I am beginning to catch up with life and a positive attitude. War with Iran? Before January it’s a foregone conclusion. Bet your house on it if you’re still keeping up with the payments. Any activity Congress engages before putting #43 in chains and shackles (along with his best buds Cheney and Rove, proves my point. Until they are in a safe place and out of the war business (Guantanamo Bay would work) our future is as promising as a root canal. Congress (the general idea was called “checks and balances”) is collectively little better than accessories to real lies, high crimes and felonius deprivation. There comes a time when you know you can’t avoid crashing into that semi-truck whose drunk driver just crossed the white line into your lane, so you simply enjoy breathing while you can before the inexorable impact with the next dimension. That’s what I’m doing now, and that accounts in part for my more positive attitude. It only hurts when I laugh,
The neighborhood association newsletter is done, the proofreading of the American Aviation Historical Society Newsletter is DONE, scanning some recently arrived aviation magazines for indexing later today is DONE, and delivering two more recently demised mice to the Vine Street Nature Conservancy to fertilize the green profusion is DONE, and that last item reminds me. . .
Thanks to my gradually fading hearing, and perhaps tecause the mice are wearing socks, I missed the usually aural clues that I was harboring freeloaders, starting about the time I came home after walking out of Kentucky Fried Chicken on Ninth Street. (See How I Saved $11.95…previously posted). COINCIDENTS (as #43 or Dan Quayle might say) ? I doesn’t thank so.
Point ISZZ that because I was not looking for them, expecting them this summer, my first clue that Blogger S’ouse was inhabituated by them was when I watched a dark street sprint from under a big old chair to my record albums. How it squeezed into that tight space between record jackets and speakers is a mystery. I knew right away that I was hosting “meese” as the old Hanna-Barbera cartoon characters said, and as they also said, “I hate meeses to pieces.” It was time for counter-offensive action, and I don’t mean insulting Democrats as much as I insult Republicans. It was time to break out the County Market Split Top Wheat and traps again.
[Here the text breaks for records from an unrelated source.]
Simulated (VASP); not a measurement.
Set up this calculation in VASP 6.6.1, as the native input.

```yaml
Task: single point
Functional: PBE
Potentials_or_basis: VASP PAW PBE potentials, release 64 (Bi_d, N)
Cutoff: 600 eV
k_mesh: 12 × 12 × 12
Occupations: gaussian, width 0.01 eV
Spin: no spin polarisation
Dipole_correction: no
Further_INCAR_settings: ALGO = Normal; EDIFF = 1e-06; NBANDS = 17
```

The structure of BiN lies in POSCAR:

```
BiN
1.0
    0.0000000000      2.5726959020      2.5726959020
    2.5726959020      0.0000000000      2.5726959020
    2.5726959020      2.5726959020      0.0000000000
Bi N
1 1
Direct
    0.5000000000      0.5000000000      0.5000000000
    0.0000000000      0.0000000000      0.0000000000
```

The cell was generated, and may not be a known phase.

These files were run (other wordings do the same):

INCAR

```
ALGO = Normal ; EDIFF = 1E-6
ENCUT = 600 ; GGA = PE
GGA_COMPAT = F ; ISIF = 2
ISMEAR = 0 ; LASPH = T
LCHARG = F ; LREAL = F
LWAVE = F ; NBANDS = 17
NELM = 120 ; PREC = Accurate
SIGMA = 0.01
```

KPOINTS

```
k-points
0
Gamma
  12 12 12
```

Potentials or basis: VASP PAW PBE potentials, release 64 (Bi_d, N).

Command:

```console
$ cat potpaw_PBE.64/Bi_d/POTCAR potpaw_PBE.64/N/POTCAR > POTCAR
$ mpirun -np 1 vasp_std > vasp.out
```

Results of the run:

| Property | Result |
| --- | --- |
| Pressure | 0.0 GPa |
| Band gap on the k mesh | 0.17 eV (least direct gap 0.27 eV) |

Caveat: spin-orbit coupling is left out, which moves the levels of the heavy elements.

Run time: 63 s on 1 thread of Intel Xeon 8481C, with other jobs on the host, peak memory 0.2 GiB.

It’s been a bountiful harvest so far. Four and counting. I deposit them on newsprint (only the best: Illinois Times) dump them in the back yard greenery as far from the house as possible, pitch the IT pages in the nearby container, return to the house, wash mon hands and return to normal programming.
The battle continues. I know I’m making progress, and the plants in back have never looked better.
Live long . . . . . . . . . and proper.